I also think that this snowball effect can be leveraged to extend the reach of eLearning efforts. In one sense, it’s really not anything different than good old fashioned word-of-mouth advertising. But I also think there’s a more nuanced aspect to this that not many have thought about.

Let’s say you’ve developed an eLearning module on some particular skill that seems to be lacking among many of your employees and that you want to enhance through this learning effort. Not every single person in the organization needs this, but leaving it up to each one to decide means there’s probably going to be quite a few people who don’t think they need it when they really do. What I’m suggesting is that you use a snowball sampling technique to build the ranks of people taking the course.

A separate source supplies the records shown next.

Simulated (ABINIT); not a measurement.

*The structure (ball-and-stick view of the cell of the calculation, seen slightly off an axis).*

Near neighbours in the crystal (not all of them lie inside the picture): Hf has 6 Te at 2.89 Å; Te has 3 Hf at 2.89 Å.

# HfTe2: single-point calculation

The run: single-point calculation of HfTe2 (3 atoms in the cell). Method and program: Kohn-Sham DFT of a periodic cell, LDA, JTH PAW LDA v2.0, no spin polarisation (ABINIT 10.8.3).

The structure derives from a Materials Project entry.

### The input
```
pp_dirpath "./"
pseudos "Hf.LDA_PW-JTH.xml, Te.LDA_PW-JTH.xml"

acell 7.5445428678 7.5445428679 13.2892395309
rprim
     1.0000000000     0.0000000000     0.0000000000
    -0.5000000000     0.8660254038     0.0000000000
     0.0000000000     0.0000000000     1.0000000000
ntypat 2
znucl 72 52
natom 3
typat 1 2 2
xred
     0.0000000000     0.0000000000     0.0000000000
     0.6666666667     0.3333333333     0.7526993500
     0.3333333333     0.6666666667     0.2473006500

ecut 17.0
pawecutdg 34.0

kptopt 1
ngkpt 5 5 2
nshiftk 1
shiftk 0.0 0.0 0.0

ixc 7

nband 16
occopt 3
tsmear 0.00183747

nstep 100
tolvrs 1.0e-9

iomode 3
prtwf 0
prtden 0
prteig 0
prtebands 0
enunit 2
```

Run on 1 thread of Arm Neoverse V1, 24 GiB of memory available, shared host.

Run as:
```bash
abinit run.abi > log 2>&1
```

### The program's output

Starting with the eager beavers who sign up to take it right away because they both realize they need it and want to improve in it, you ask them to basically “sell” this eLearning course to others who they think need it. Obviously, if it were a module about active listening, you don’t want your initial wave out in the workplace calling people out because they’re terrible at active listening. Subtlety is the key. What they should be highlighting is how valuable the course was to them, even when they thought it wouldn’t be (and yes, this is all based on the assumption that you design really exciting, engaging, compelling eLearning programs).

Academic studies of eLearning have already successfully used snowball sampling as a way to enroll participants into the course being studied, so we already know it can work for eLearning recruitment. The next step is to apply it specifically in the workplace eLearning environment.